The Government’s push to increase competition in financial services is breaking down the longstanding barriers to entry that have protected the major banks’ structural advantages. The ACCC’s residential mortgage products price inquiry, mandatory comprehensive credit reporting, open banking, more flexible licensing options and proposed legislation to ease bank ownership restrictions will all support financial services innovation and encourage greater competition. New entrants are leveraging opportunities to address gaps in the market, not only with purely digital offerings but also solutions that combine digital with traditional banking values and expertise.
The regulatory and policy agenda on competition must balance the risks and opportunities posed by technology innovation. While technology offers the banks new opportunities, it also brings new strategic risks such as cyber security. New risks in turn require new governance and risk management processes, and add to the banks’ costs; for example, the rising cost of effective cybersecurity.
Increased competition also places greater pressure on conduct and lending standards as banks compete harder for new business.
Conduct and culture
The banks must also respond to a far-reaching conduct and culture agenda.
The Royal Commission has highlighted ongoing problems with bank culture, governance and remuneration. Evidence presented to the Royal Commission points to breaches of customer trust by banks and a failure to protect customers from conflicts of interest arising from staff and broker remuneration models. It remains to be seen to what extent the Commission’s recommendations will impact the banks’ future operations and business models.

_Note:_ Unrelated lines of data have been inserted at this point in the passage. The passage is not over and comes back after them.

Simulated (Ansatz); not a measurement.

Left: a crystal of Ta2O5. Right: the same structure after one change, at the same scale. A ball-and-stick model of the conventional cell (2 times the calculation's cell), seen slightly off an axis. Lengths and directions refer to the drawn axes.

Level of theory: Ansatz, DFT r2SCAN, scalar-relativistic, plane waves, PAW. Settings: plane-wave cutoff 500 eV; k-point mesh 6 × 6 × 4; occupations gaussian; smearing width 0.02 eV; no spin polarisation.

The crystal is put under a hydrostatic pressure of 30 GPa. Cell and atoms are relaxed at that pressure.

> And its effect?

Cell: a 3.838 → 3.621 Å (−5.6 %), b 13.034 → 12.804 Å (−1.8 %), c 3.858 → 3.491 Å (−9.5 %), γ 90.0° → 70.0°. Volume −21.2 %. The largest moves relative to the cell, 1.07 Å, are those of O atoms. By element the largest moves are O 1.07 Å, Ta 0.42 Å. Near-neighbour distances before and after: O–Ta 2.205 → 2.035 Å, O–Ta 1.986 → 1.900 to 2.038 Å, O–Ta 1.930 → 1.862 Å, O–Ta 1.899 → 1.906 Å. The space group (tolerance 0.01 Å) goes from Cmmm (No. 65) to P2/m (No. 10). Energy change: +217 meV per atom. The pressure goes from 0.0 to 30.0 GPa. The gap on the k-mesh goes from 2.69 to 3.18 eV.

In the meantime, APRA’s review of remuneration practices has identified shortcomings in the design and implementation of performance-based remuneration frameworks. The regulator is now urging institutions to re-evaluate their frameworks and policies. The implementation date of the Banking Executive Accountability Regime (BEAR), aimed at strengthening accountability of senior bank executives, is also fast approaching. All of these requirements will challenge the banks to extract business value from what may be seen as a compliance exercise.